I like to put out seasonal activities throughout the year in as many curricular areas as I can. Due to the TONS of resources available on the world wide web, I am never at a loss for finding new things to make for the classroom. When I think back to how I made materials in the past when I taught Montessori, I can't believe how many hours I must have spent on them. At that time (12 years ago), I found black and white pictures in books, copied them, colored them by hand, cut them out, glued them onto a background, then laminated them. Now, it's as easy as downloading a file, printing it, and laminating it OR doing a "virtual" cut and paste (already in color) on the computer.
Many of the new things out this week are materials gleaned from web resources.
This is an alphabet matching activity I printed off from Kidssoup. Doesn't it look great on the red gingham metal tray I found while thrifting this summer?? To do this activity, the child matches the apple with the uppercase letter to the blossom on the tree with the lowercase letter. I programmed the back of the apple cards with the lowercase letter to allow for independence and cross-checking. This activity will go on the language shelf.
This is an apple matching game also printed from Kidssoup. Three children can play this at once. To play, the matching cards are placed facedown in the center of the rug as shown in the photo. The children take turns turning over a card and seeing if it matches their board. If it does, they place it on their board. If not, they can give it to the person who has the match on their board. I placed this on the sensorial shelf since it involves visual discrimination skills.
This is a new Practical Life activity that I pulled together to go along with our apples for September. I found this cute little green pail and the apple pencil toppers among all the goodies in my cupboards. I added the ice cube tray and the strawberry huller and it was shelf-ready.

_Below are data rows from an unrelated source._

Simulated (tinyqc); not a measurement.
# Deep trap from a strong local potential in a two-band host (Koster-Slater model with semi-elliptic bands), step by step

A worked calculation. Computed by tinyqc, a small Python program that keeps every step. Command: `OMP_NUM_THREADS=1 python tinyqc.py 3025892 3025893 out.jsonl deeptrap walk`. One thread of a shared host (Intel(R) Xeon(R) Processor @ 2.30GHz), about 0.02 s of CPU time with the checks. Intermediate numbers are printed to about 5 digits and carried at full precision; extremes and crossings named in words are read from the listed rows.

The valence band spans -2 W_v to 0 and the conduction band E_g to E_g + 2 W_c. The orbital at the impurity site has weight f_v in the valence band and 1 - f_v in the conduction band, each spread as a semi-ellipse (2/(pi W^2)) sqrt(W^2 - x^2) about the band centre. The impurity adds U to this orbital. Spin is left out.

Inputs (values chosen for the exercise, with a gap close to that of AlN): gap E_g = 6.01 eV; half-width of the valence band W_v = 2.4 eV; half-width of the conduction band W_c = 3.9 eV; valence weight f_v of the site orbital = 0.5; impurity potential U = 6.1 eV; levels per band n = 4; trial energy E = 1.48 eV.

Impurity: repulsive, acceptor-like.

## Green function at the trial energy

And this little basket has three large apples cut from craft foam and a worm cut from brown felt. This is a little guessing game to play with a friend. Two children may do this activity together. One child covers their eyes while the other child hides the worm under one of the apples which have been laid out on a rug. The other child then uncovers their eyes and guesses which apple is hiding the worm. I like having these types of simple games out. They are very helpful for developing friendships between children. Last week I had a few teary children, which is to be expected the first week. When I was able to engage the teary child in an activity with a content child, oftentimes the sadness disappeared and the basis for a new friendship was formed.